The decrease in cost of goods sold of approximately $153,000 from $965,000 in
1999 to $812,000 in 2000 is a result of implementing cost improvements
especially by the efficient use of pigments and better purchasing techniques for
quartz.

As a result of the above increase in revenues of $339,000 and decrease in cost
of goods sold of $153,000, the Company's gross margin improved by $315,000 to a
profit of $100,000 for 2000 compared to a loss of $215,000 for 1999. The
increased sales and reduced costs of production for decorative particles and
performance aggregates is a result of focusing on operations in St. Augustine
and reducing the Company's efforts in Dunkirk along with ongoing cost
improvements

Selling general and administrative expenses decreased by $417,000 to
approximately $697,000 for 2000 as compared to approximately $1,114,000 for the
same 1999 period. This decrease was primarily the result of a $31,000 decrease
for Board of Directors Options; a $209,000 decrease in professional fees for
consultants, lawyers and accountants; a $14,000 decrease in employee options; a
$12,000 decrease for telephone expenses; and a $117,000 decrease for salaries ,
payroll taxes and fringe benefits due to a reduction in staffing.

Interest and other income increased by approximately $51,000. The increase was
primarily attributed to Dunkirk space rental of approximately $49,000 and St.
Augustine space rental of approximately $2,000.

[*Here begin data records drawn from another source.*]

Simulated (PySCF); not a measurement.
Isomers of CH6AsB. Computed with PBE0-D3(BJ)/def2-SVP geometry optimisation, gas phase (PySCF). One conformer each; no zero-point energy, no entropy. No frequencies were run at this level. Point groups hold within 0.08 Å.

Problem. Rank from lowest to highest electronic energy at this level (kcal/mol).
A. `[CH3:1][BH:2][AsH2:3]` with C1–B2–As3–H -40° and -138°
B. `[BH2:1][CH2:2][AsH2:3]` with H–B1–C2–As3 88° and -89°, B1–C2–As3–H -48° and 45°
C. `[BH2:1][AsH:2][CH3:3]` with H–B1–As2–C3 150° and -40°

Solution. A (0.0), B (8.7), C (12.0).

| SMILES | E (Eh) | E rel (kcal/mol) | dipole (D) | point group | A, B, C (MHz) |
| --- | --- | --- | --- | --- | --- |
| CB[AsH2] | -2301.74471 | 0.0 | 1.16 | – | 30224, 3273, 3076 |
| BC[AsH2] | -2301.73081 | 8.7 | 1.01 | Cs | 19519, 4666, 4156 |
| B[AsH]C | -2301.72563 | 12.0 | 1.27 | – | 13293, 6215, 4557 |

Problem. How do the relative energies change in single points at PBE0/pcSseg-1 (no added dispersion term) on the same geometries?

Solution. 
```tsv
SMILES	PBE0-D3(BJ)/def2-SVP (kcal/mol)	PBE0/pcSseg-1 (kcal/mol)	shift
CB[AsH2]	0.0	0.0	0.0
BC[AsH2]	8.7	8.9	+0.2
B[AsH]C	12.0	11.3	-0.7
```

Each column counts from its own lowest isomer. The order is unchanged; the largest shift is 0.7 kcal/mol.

The Company realized a gain of approximately $164,000 from an equipment auction
conducted in January 2000 at Dunkirk.

Interest expense decreased by $181,000 to approximately $183,000 for 2000 from
approximately $364,000 for 1999. The decrease was primarily attributable to the
cancellation of debt in exchange for the Series B Preferred Stock and the
satisfaction of loans in September 1999 for the total reduction of debt of
approximately $2,988,000

The Company recorded an extraordinary item (See note 6) for the gain on debt
retirement of $805,000 in 1999 as a result of a gain of $747,000 on the
satisfaction of two loans paid-off to the ESDC and a gain of $58,000 for the
accounts payable forgiveness granted to the Company by its former legal
counsels.

Preferred stock dividends decreased by approximately $649,000 from approximately
$1,045,000 for 1999 to approximately $396,000 for 2000 due to a decrease in
preferred stock resulting from Series A preferred stock being converted into
common stock.


                                       16
<PAGE>

Liquidity and Capital Resources

The Company's business is capital intensive. The Company has funded its
operations principally from private debt and equity financing and the proceeds
from its IPO. Presently, the Company has limited revenue, has suffered recurring
losses from operations and has a net capital deficiency. The Company has a need
for financing. Management has implemented operational changes and has
restructured certain debt; however, management cannot predict the success of
these operational changes. These conditions, among others, raise substantial
doubt about the Company's ability to continue as a going concern. These issues
also create an uncertainty as to the recoverability of recorded assets and
satisfaction of liabilities.

Net cash used in operating activities for the nine months ended March 31, 2000
was $714,124. Net income for the period used cash of $586,687, net of non-cash
charges for depreciation and amortization, the gain on debt retirement reported
as an extraordinary item and stock compensation expense. In addition, cash was
used for the net change of $127,437 in our operating assets and liabilities,
consisting primarily of an increase in accounts receivable, a decrease in
prepaid expenses and other current assets, a decrease in reserve for disposal
and a decrease in accounts payable and other accrued expenses.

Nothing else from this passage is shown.